← /writing/tech·2026 · 03 · 08·8 min read

Building a multi-source financial state model: reconciling CRM, payments, and bank into one view

How the console became a system of display, not a system of record - and why that decision held up under load.

companion: Building a Financial Operations Console for MSME Businesses

Three sources of truth, none of them yours, all of them disagreeing about whether an invoice has been paid.

That was the operational reality of the MSME console. The CRM said one thing about the customer relationship; the payment gateway said another about the actual debit; the bank statement said a third when the money landed. The console's job was to be the fourth source of truth - the one the business owner could trust - derived from the other three.

This writeup is about how that derivation worked.

The decision

The console was a system of display, not a system of record. We owned no canonical financial data. We owned a projection over data we didn't write.

Every external update - CRM webhook, payment gateway event, bank statement row - was ingested as an internal event in a normalised schema. The console rendered views over those events, not over the source systems directly. The source systems remained writable from outside (the sales rep updates the CRM, the payment gateway issues the invoice, the bank settles the debit). The console caught up in seconds.

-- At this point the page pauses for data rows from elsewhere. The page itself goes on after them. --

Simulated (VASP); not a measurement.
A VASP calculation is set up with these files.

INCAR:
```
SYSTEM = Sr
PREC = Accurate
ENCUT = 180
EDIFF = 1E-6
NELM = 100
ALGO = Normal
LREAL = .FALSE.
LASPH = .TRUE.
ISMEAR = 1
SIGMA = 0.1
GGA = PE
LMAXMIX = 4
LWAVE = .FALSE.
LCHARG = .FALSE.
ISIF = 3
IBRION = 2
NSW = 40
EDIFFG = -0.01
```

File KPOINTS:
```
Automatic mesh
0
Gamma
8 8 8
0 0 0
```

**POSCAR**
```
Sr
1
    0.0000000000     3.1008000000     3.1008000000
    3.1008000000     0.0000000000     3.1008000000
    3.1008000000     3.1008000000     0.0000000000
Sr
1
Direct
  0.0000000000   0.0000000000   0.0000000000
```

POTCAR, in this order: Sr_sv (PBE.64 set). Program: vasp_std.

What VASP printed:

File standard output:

This decision had three consequences:

  1. The console was eventually consistent. A change in the CRM was visible in the console seconds, sometimes minutes, after it landed. This was a feature, not a bug - the customer was working in their CRM, not in our app.
  2. The console could survive a source going down. If the payment gateway's webhooks broke for an hour, the console kept showing the last-known state, with a freshness indicator. Polling fallback caught up on recovery.
  3. The console could absorb a new integration in days, not quarters. Customers who wanted their accounting tool integrated got a connector exercise, not a re-architecture.

The integration spine

Every integrated system had two paths into the platform: webhook (push) and polling (pull, fallback). The webhook was preferred; polling caught up on what the webhook missed.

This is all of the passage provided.